You are redirected to the Roles page.
2. Obtain the ARN and external ID
-
On the Roles page of your IAM console, click the role that you created above.
-
On the <Role name> page, Summary section, click the copy icon below the ARN field and save it securely like any other password.
-
In the Trust relationships tab, copy the external ID corresponding to the sts:ExternalID field. For example, hevo-s3-dest-external-id in the image below.
You can use the ARN and the external ID while configuring S3 as a Destination in Hevo.
Connection method: Using access credentials
To connect using access credentials, you need to add an IAM user for Hevo and assign the policy created in Step 2 above to it. You require the access key and the secret access key generated for this user to grant Hevo access to your S3 bucket.
Note: The secret key is associated with an access key and is visible only once. Therefore, you must save it or download the key file for later use.
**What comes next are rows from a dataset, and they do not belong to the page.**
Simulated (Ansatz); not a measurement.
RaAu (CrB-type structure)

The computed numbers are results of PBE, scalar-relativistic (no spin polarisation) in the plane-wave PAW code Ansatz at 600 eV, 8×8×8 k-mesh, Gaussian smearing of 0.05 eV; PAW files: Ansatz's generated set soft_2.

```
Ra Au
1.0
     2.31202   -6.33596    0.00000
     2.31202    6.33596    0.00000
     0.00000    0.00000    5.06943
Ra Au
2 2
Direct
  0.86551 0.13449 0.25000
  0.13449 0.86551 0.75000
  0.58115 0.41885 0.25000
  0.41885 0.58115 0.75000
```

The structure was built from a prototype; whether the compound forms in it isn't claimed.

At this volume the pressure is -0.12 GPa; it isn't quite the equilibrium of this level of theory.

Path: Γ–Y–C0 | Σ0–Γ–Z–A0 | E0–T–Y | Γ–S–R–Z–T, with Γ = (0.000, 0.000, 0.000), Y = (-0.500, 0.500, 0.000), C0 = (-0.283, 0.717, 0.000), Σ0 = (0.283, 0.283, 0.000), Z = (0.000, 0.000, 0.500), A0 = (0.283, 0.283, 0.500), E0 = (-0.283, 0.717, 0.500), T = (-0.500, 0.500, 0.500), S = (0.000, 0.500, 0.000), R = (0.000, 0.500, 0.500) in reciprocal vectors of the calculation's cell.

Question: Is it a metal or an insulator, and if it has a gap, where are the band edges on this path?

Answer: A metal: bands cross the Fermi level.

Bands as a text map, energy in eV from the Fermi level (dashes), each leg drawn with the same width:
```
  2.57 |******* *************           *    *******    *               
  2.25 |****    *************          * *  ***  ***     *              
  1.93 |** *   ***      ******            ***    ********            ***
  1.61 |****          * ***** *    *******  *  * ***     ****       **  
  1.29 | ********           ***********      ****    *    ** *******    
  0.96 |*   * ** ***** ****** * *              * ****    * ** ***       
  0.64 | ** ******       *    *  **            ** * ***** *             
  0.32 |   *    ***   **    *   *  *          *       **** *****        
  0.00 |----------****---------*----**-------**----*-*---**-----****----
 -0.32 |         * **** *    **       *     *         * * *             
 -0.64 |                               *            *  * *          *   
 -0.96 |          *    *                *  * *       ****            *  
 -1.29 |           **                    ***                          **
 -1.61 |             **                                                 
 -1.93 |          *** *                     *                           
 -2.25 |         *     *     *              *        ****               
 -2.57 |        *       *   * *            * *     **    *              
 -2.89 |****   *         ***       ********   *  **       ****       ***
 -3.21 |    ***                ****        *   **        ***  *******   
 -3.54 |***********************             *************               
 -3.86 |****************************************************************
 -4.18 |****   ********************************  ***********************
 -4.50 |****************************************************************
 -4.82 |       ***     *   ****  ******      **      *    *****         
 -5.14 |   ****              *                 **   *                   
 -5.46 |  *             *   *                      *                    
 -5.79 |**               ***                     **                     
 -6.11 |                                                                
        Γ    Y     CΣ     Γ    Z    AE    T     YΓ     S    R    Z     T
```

1. Create an IAM user and assign the IAM policy
-
Log in to the AWS IAM Console.
-
In the left navigation pane, under Access management, click Users.
-
On the Users page, click Create user.
-
On the Specify user details page, specify the User name, and click Next.
-
On the Set permissions page, Permissions options section, click Attach policies directly.
-
In the Search bar of the Permissions policies section, type the name of the policy you created in Step 2 above.
-
Select the check box next to the policy to associate it with the user, and at the bottom of the page, click Next.
-
At the bottom of the Review and create page, click Create user.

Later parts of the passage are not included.